This is how it all began – as told by Mike Killingsworth in his own words.
Two years ago our son James gave me a copy of the book written about the re-enactment of the original Peking to Paris race that was shown in Australia on ABC television. I read it with interest and then put it aside. A month or two later James wrote to me from Singapore advising me of a company in the UK that had run two previous P-P rallies and was planning a third in 2013. He suggested we enter! I mentioned this to my darling wife and typically she said “you cannot not go! what an opportunity to do something like this with your son”.
And so the planning started. The company running the event, the Endurance Rally Association, were most helpful and gave us tons of advice. We looked for a car and decided on an EH Holden for a number of reasons, not the least being it is an Australian icon and we could paint it in Neptune Racing Team colours just like our NRT Mustang.

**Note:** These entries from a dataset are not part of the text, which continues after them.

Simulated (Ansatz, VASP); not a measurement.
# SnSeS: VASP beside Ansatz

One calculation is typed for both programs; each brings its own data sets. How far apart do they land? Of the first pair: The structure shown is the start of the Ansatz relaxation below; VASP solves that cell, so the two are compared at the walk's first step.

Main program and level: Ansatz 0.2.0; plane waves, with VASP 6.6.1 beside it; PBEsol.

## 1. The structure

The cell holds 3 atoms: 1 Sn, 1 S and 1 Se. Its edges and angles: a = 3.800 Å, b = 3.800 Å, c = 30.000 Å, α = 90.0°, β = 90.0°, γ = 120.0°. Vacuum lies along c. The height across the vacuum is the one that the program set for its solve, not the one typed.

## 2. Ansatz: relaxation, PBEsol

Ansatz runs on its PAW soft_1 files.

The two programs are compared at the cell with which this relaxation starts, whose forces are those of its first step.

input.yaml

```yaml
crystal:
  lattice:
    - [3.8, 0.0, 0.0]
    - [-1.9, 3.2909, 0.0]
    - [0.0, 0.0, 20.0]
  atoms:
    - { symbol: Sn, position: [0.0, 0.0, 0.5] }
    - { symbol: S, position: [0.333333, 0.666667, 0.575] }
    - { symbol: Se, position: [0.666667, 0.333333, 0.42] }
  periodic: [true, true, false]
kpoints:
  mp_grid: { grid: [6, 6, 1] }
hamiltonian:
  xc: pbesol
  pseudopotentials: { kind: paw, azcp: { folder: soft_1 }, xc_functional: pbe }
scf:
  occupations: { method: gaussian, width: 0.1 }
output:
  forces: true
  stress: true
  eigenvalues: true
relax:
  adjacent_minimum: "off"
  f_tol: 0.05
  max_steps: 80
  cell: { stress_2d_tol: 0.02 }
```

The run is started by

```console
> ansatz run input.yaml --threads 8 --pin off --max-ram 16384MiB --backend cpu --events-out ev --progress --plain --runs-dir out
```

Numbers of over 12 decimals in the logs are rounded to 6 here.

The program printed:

Not long after we purchased the EH the enormity of the project hit me, especially the car preparation. Despite the promise of help from a good friend who is an excellent mechanic, I was daunted by the preparation required to get the car to a satisfactory standard.
Casting around for a solution I happened on an FX Holden that had actually completed the rally in 2010, winning its class and finishing fourth overall despite a badly damaged engine. A quick trip to Sydney and the car was purchased. Shipped to our shed in Ocean Grove to start work, removing the engine and going over the rest of the car.
About this time my mechanic friend mentioned he knew of a garage in Clayton where P-P cars were being prepared. We contacted Ras Hansen and he kindly came down to Ocean Grove one evening to assess our project. Having looked at both cars his determination was that the EH was the better car. Both cars would require significant work to ensure completion of the rally, a difficult drive from Beijing across the Gobi Desert, through outer Mongolia, Siberia and the rest of Russia and into Europe. 12,247 km overall. Further the EH was a stronger car to begin with and, to James’ delight, we would be competing in “our” car rather than somebody else’s.
My mechanic friend Dave Malkin set about getting the car a RWC so we could have it registered and then stripped it to a bare rolling shell to be transported to the Vintage and Classic Garage in Clayton.
Ras Hansen has proven to be the ultimate “find”. A seriously competent engineer, he and his assistant Ryan have done all the structural work on the car which has included a new HR Holden ball joint front end with disc brakes, full roll cage stretching between the front and rear suspension, 110 litre fuel tank fitted inside the boot and a myriad of other modifications all within the rules of the rally. I am hoping to be able to say that we have the best prepared car in the rally though some I saw recently in the UK were very good!
Additionally we have been very lucky to secure the services of Erik, Clint and Cooper at Peninsula Collision Repairs for all the body work and a magnificent paint job as well as Ben Connelly from Torquay for a fully balanced “179″ to go in front of the Aussie 4 Speed gearbox. Numerous other businesses in Geelong have been helpful as well.
In January this year the car was basically completed to a driveable condition. James was able to come down from Singapore for a week to oversee the final stages. Ben Connelly wanted the engine run in on a “dyno” and this we did. Having completed that to Ben’s satisfaction we trailered the car back to our shed where Dave and Ras spent a whole Saturday ensuring that every single part and system was up to standard. Having done that, they then test drove the car before allowing James and I to drive it.
The next day was a Sunday and James had to return to Singapore on the Monday so he and I took a long, 350, km trip to Colac, Ballarat and home. I called Ras that night with a list of defects – “bugs on the windscreen” was the only one. A credit to all who had helped with the car.
The car is due to ship in mid to late March so now the concentration is on getting kilometres on it (2500 to date) and finishing off all the little things that make the difference. Time will tell.